A 1950s YouTube video about cricket

Still gummed-up. Just too many things open, I assume.

One particular gummer-upper is leaving YouTube Videos open and paused.

Like this short bit of film (a bit over a quarter of an hour long) done in 1950 by the British Council about cricket and its magically universal, quasi-religious appeal. GodDaughter2’s Dad sent me the link to this many weeks ago, and I started watching, cringed a bit, but then, still determined to force myself to watch it all, in all its post-WW2, pre-Sixties non-glory, I kept the thing paused and open, until now.

In 1950 everyone English loved cricket, and assembled in suits at Lord’s to watch or, if they were a member of the miserable majority for whom that was impossible, no matter. All civilised or would-be civilised people, everywhere on earth, could listen to the cricket on the radio, thanks to John Arlott and his posh colleagues. Arlott himself spoke a bit un-posh, which meant that everyone could love cricket. Although of course, you were, then, ideally English-posh, you didn’t have to be English-posh. You merely had to aspire to that happy state, and who on earth, in 1950, did not do that? Then? Nobody. Look, even people in turbans could play or attend to cricket, no matter what their colour or their creed, or how amusingly and wrongly they spoke English, i.e. in the opposite way to the way other-narrator (besides Arlott) Ralph Richardson spoke English. You could be an Or-stralian, non-posh, even non-white and non-Christian and talk English like a music hall joke character covered in black make-up, and still be part of cricket. Cricket was ultra-inclusive.

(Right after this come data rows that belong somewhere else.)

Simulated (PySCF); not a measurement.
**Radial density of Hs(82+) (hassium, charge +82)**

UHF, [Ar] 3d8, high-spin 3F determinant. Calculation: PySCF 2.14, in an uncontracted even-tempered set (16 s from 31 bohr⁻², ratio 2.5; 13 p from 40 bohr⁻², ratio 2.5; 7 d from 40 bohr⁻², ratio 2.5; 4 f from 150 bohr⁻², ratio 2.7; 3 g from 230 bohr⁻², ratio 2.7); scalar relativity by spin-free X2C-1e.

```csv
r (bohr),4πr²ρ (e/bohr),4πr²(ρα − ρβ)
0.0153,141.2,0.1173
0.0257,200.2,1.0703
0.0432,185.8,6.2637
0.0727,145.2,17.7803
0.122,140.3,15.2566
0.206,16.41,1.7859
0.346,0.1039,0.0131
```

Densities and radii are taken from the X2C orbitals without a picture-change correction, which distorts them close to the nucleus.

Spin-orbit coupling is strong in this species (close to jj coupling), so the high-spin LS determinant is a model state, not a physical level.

There follow a string of comments to the effect that the world is crap now compared to what it was in the 1950s. (I dissent. For starters, I can now have a blog. Nobody could have a blog in 1950. Also, I enjoy T20 cricket as well as the day-after-day-after-day version of cricket which was all they had back in 1950.)

It all makes a fascinating contrast to the equivalent efforts now being made to make cricket really, properly inclusive, in the form of pieces of writings like this, by ESPN’s Daniel Brettig, about all the micro-aggressions that non-white cricket people still have to put up with these days, but really, really should not have to.

5 thoughts on “A 1950s YouTube video about cricket”

  1. The edited of this posting was a shambles, because I found I could only do it after it had been “published”. Sorry if you were then actually trying to read it. But, I think it’s done now.

  2. Of course cricket is much more popular around the world today than it was in 1950 and indeed that it ever has been before. Portions of the English cricketing establishment seem to waver between being unaware of this and somewhat resenting it. The Australian reaction has been more to embrace it wildly as long as there is money in it, which I think is a better one.

  3. It all depends what you mean by “BLM”, doesn’t it?

    Does it mean: black lives matter? (They do.) Or does it mean the organisation Black Lives Matter, and all of its political programme? (That stinks.)

    I think that for most sportsmen, in England, for now, it means the first. And I also suspect that for most of the English yobs booing, it also means the first.